Nancy Reagan passed away Sunday at the age of 94. It’s like the end of an era. The students I teach now were born after Ronald Reagan left office; they have no personal knowledge of him or how he impacted our country. Lacking knowledge of perhaps the greatest president of the twentieth century, they obviously know nothing about his wife either.
Nancy Davis was a Hollywood actress in the late 1940s who was falsely accused of being a communist, her name being the same as another Nancy Davis who was the suspicious one. Out of concern for her future, she called on the president of the Screen Actors Guild, Ronald Reagan, to explain the situation. He got it straightened out and, in the process, their relationship began.
Reagan had just gone through a wrenching divorce from another actress, Jane Wyman, a divorce he didn’t want and for which he was not at fault. When Nancy Davis entered his life, he said later, she gave his life back to him. They were married in 1952, a marriage that lasted fifty-two years until his death in 2004.
Nancy Reagan’s film career pretty much came to an end after her marriage, and she spent those next fifty-two years as an anchor of stability for her husband. When he embarked on his political career in 1966, she was solidly in his corner. She also was his prime encourager to seek the presidency in 1980.
After the assassination attempt in 1981, she began to turn to an astrologer for some guidance, something that her husband did not engage in. When I had the opportunity during my sabbatical to interview the Reagans’ former pastor, Donn Moomaw, he indicated that he was never sure just where she stood spiritually but that he had stayed in touch with her and had recently (2014) spoken with her again about faith in Christ. He believed she was very open to his words.
Of course we have to leave it in God’s hands as to her eternal destination, but based on Rev. Moomaw’s testimony, I am hopeful that she is now not only reunited with her husband but also basking in the presence of her Savior.
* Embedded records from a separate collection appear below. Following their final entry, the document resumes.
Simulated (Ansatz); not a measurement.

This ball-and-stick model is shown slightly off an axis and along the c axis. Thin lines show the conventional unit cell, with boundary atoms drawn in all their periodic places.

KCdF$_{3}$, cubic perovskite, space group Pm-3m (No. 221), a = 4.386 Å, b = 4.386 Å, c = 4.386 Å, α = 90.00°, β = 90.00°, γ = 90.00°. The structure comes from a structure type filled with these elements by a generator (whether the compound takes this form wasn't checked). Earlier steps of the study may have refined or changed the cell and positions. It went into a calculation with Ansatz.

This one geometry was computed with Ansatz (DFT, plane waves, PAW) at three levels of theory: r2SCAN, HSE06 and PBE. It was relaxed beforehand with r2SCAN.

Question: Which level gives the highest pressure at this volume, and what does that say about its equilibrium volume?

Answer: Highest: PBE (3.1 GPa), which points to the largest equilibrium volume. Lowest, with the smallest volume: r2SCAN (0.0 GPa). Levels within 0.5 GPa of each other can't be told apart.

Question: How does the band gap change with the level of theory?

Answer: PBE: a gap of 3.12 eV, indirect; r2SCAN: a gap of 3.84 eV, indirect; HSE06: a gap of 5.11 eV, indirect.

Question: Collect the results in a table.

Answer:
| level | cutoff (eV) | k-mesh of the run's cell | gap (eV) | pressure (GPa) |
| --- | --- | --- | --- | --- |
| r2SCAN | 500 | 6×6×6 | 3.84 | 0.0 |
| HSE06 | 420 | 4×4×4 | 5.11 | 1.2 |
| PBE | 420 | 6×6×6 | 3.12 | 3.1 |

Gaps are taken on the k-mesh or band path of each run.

Nancy Reagan was a woman of class and good taste, someone admired by many. May that be the memory we have of her this day. Her body will be laid to rest next to Ronald Reagan’s at his presidential library. The next time I visit there—and I do hope there will be a next time—my visit to the gravesite will be to commemorate both of them and the public demonstration they offered of a marriage—if not exactly made in heaven—that showcased how genuine love for one another can be achieved on this earth.